Beryl a little stronger, closes in on Southeast U.S. coast
The beach-going weather this Memorial Day weekend will deteriorate rapidly this afternoon along the Southeast U.S. coast near the Florida/Georgia border, where Subtropical Storm Beryl is steadily closing in. A hurricane hunter aircraft found top surface winds near 60 mph in heavy thunderstorms to the northeast of Beryl's center at 9:15 am EDT this morning; top winds in the region to the southwest of the center were a little weaker, near 55 mph. This region is now approaching the coast of northern Florida. Winds at the Buoy 41012, 46 miles ENE of St. Augustine and to the southeast of Beryl's center, hit 38 mph gusting to 49 mph, at 11 am EDT this morning. Wave heights at the buoy were 12 feet, and Beryl is driving heavy surf that is generating dangerous rip currents along a large section of the Southeast U.S. coast. On Saturday, at least 32 people were rescued by lifeguards at Tybee Island, Georgia due to strong rip currents generated by Beryl's crashing surf.
Figure 1. True-color MODIS satellite image of Beryl taken at 12:20 pm EDT May 26, 2012 by NASA's Aqua satellite. At the time, Beryl was a subtropical storm with winds of 45 mph.

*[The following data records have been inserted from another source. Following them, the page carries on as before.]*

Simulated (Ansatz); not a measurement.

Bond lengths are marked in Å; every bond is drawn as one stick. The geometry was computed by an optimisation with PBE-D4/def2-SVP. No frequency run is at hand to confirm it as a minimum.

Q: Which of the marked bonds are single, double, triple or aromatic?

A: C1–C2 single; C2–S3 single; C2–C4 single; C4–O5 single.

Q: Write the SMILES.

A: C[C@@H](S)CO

Figure 2. Morning radar image from the long-range radar out of Jacksonville, FL.
Forecast for Beryl
Beryl is still a subtropical storm, as evidenced by its large, cloud-free center, but the storm is steadily building a large amount of heavy thunderstorms near the center this morning, as the storm traverses the core of the Gulf Stream. The warm 27 - 28°C (81 - 83°F) waters of the Gulf Stream are helping warm and moisten the atmosphere near Beryl's core, and it is possible that Beryl will become a tropical storm before landfall late Sunday night. As I explain in my Subtropical Storm Tutorial, the fact that the storm has not been able to generate a tight inner core with heavy thunderstorms near the center will limit its intensification potential, and we need not be concerned about rapid intensification of Beryl while it is still subtropical.The clockwise flow of air around an extremely intense ridge of high pressure that is bringing record heat to the Midwest this weekend is currently driving Beryl to the west. As Beryl approaches the coast tonight, the storm will move off of the warmest Gulf Stream waters into waters that are cooler (25°, 77°F), and with lower total heat content. A portion of the storm's circulation will also be over land, and these two factors will limit the storm's potential to strengthen. Beryl is also struggling against a large amount of dry that surrounds the storm, due to the presence of an upper-level trough of low pressure. The 11 am Sunday wind probability advisory from NHC gave Beryl just an 6% chance of becoming a hurricane before landfall. Flooding due to heavy rains is probably not a huge concern with this storm, particularly since the Southeast U.S. coast is under moderate to extreme drought. The 3 - 6 inches of rain expected from Beryl will not be enough to bust the drought, since the Southeast U.S. is generally suffering a rainfall deficit of 9 - 12 inches (Figure 4.) Heavy rains from Beryl will begin affecting coastal Georgia and Northern Florida near 3 pm Sunday.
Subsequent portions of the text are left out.